By Sadie Young
Shout out to my ladies that use Tinder! I know, girl, you’re just on there for fun; you’re just bored and find it entertaining; you’re not looking for anything serious from it. I’ve heard it all, because I’ve said the same things. Tinder is, well, the epitome of this generation. Let’s look at some hot men, but really just a bunch of gym-going shirtless meatheads, and figure out which one I could stand to spend an evening with.
Tell me I’m not right! I’m just as stuck in this 20-something gen as you, so we might as well grin and bear it, and at the very least get some good stories out of it. So here's my Ode to Tinder: The Good, the Bad, and the Netflix & Chill.
I’m not going to say that every Tinder date I’ve been on has been an epic fail, because there’s some good in everyone, right? I’m searching through my archive of Tinder dates for this part—which dates were actually not terrible?
I found it! The dates that didn’t end in “Hey, wanna come back to my place?” were the best. Why? Because I was respected as a woman. There were no expectations of sexual favors (I wish I could say that with every date I’ve been on).
Ladies, every time I make out with someone on a first date there’s about a 99% chance that I’ll never talk to him again. We used each other for a mutual need, not because we had any sort of care or interest for each other. That might sound outdated, but it works for me. So thanks respectable Tinder men, you’re one in about 1000.
Oh man could I go on this rant forEVER! We’ve all had them, the “Oh I left my wallet, could you pay?” dates. But Tinder has created a whole new category of bad dates/experiences. Such as the following:
I take gym selfies and am secretly compensating for something profiles.
If you’re brave enough to swipe right, these guys almost never message first. “You’ve padded my ego enough by swiping right, now come take a pic of me while I’m flexing my muscles bae.” If you do manage to go on a date with these guys it always starts and ends on the couch. “Netflix and chill yo, you down?”
All of my pictures are me partying hard and taking shots with like 12 girls.
Be warned, they might be hot, but they’re the most crude. “DTF girl, you in? ...Well I’m going to be” (insert winky face and mandatory “that’s what she said”). Except, the “that’s what she said” is actually what they meant by that statement. Run ladies, these are the worst.
I only have pictures of my face and look jaded and shy.
Oh he’s kind of cute and he looks sensitive, how adorable. Jk, he’s actually 5 feet tall and takes me back to his apt for ice cream and a movie in his pigsty of a room with a mattress and stack of blankets on the floor. Hell no. Never again.
I’m and adventurer and my pics show all of the cool outdoorsy things I do.

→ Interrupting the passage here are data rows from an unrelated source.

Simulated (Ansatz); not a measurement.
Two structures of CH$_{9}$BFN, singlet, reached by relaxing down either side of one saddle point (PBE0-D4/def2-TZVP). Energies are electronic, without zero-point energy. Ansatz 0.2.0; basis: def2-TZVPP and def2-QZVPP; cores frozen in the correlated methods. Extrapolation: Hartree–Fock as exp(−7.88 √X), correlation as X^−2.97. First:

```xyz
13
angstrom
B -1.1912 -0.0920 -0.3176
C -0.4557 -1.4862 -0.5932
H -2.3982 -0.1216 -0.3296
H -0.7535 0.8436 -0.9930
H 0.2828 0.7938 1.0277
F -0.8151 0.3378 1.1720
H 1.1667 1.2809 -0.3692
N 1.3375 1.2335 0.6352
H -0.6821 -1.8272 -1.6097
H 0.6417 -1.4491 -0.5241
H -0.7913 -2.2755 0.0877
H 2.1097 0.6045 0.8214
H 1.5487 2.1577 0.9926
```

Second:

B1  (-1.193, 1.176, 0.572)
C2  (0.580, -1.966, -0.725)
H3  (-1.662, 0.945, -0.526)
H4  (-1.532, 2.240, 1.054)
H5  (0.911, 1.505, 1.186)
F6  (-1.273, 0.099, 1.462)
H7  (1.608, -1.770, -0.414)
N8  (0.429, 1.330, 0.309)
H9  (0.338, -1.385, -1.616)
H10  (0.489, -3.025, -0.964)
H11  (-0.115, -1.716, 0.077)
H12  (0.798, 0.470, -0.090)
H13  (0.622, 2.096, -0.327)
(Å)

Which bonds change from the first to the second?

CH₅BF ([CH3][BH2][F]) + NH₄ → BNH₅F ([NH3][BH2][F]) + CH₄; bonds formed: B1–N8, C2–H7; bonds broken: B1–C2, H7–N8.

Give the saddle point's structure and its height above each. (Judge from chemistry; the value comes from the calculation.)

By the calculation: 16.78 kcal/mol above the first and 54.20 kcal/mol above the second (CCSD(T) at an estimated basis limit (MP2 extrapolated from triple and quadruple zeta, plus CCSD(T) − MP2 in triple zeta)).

These can be hit or miss. They’ll probably message you, asking you if you want to go an adventure. For the spontaneous girls that don’t mind ending up stuck in a rain storm at the top of a mountain in the middle of the night, these guys are for you.
The Netflix & Chill:
Does this even need any explanation? I think not.
My Ode to Tinder now comes to an end. To my ladies: proceed with caution. Deuces.